Mizell Live-Stock Co. v. Smith

Roan, J.

William M. Smith contracted for the purchase of a mule from Patterson Brothers & Lewis, and at the time of the purchase delivered to them his note for the purchase-price, in which title to the mule was retained in the vendors until payment of the debt. Smith failed to pay the note when due, and, by his consent, the vendors, through their agent, took possession of the mule. Smith told the agent at the time, however, that if he would go with him to see his father, I. D. Smith, his father would pay for the mule. They went together and saw I. D. Smith, and the agent, acting for the vendors, contracted to sell the mule to I. D. Smith, telling him that if he purchased it he would get a good title, and agreeing to extend credit to him for the purchase-price. The agent did not have a blank note with him, so he told I. D. Smith that he could sign his name on the note given by William M. Smith for the purchase-price of the mule. I. D. Smith signed the note, below *594the name of William M. Smith, and took charge of the mule and turned it back to his son, who was his tenant, working on his place, and the son, under that 'arrangement, kept and worked the mule until it was levied on under an execution against the son in favor of the Mizell Live-Stock Company. A claim was interposed by I. D. Smith, and on the trial of the claim case, the court, at the conclusion of the evidence, directed a verdict for the claimant. The plaintiff in execution excepted.

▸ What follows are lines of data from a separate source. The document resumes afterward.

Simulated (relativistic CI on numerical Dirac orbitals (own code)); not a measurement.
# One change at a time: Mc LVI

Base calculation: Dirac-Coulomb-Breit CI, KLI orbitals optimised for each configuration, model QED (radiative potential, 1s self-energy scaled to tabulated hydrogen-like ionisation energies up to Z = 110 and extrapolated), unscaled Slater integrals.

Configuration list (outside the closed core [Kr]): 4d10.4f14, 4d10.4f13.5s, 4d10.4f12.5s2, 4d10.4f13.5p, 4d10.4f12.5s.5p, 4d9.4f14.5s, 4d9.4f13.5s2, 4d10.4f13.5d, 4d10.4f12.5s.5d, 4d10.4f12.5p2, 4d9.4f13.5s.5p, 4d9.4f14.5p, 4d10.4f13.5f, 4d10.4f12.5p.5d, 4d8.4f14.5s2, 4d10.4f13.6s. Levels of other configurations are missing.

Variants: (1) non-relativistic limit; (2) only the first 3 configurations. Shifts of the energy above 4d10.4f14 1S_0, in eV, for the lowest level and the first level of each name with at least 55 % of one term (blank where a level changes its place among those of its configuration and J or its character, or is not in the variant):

Undisputed evidence in the record shows that I. D. Smith, the claimant, paid the entire purchase-price for the mule, and that when he finished paying it, which was prior to the creation of the debt of William M. Smith to the Mizell Live-Stock Company, the note given for the purchase-price of the mule was transferred to I. D. Smith by the vendors, without recourse. While William M. Smith had the custody of the mule after this transaction between the vendors and his father, it was as the tenant of his father. Subsequently to this transaction with the father, and at a time, as the evidence discloses, when the son had no interest in the mule, the son contracted with the Mizell Live-Stock Company for the purchase of a horse, and, as security for the payment of the purchase-price, gave them a mortgage upon the mule. He did this without the knowledge or consent of his father. This mortgage was foreclosed, and the present case arose upon the levy of the execution issued on the foreclosure of the mortgage. The father testified: “I know the mule in controversy. It is my mule. I paid for it. The defendant, William Smith, is my son, and is my tenant on a place of mine, living some distance from- where I live. I'remember that I fully paid for this mule prior to the time the execution in favor of the plaintiff in this case was issued, and prior to the time that William Smith gave the mortgage o,n this mule to the company. I never sold it to William Smith, or bargained to sell it to him, nor did I ever authorize him to mortgage it or to hold it out to anyone as his property.” This evidence is practically undisputed; and if it fails to establish title upon which the claimant can protect the mule from sale for his tenant’s debt, then all landlords who furnish stock to their tenants to work are 'at the mercy of any tenant who sees fit to give a lien upon the property he is working. It is impossible for the tenant to mortgage the property or otherwise encumber it, except by an act in the doing of *595winch he asserts the property is his. Unless the evidence somewhere discloses that the owner of the mule consented to such a representation or acquiesced in it, or fraudulently confederated with the party making it, he should not be held bound thereby. So far' as the record discloses,, this claimant did nothing that gave his son’s creditors the right to subject his mule for the son’s debts, and did not leave anything undone that honesty or common prudence would have dictated.

The claimant’s title to this mule does not rest upon the manner in which the note originally given for the purchase of the mule was transferred to him, but upon the fact that he purchased the mule from one who owned it, and paid for it in full. This he did under a contract that it was to be his; and his title was perfect in law and good in equity independently of any note given for its purchase. If title to the mule was retained in the original vendors, no lien without their consent could legally be imposed upon it by William M. Smith while they held the title. When the father finished paying for the mule, this vested him with the title eo instanti, without any transfer of the note. If William M. Smith made false representations to the Mizell Live-Stock Company concerning the title to this mule, and obtained from it credit upon the faith of those representations, and thereby defrauded the company, he may have thereby incriminated himself; but if this be true it should not affect his father, the real owner of the property, unless the father acquiesced in the representations or in some way authorized them to be made.

Exception was taken to the court’s ruling in not permitting W. T. Parks, a witness, to answer that when William M. Smith purchased the horse named Bob, for the consideration of $250, from the Mizell Live-Stock Company, and executed a mortgage on the mule here claimed, for the better securing of the debt, credit was extended to him on the faith of his being in possession of the mule in controversy, claiming it as his own. Such testimony would not be of any probative value as against the claimant, it not appearing that the claimant acquiesced in his son’s claim or the giving of the mortgage, or otherwise was acting so as to be bound by it.

The evidence in this ease was practically undisputed, and created no issue for the jury to try. Hence the court committed no error in directing the verdict. Judgment affirmed.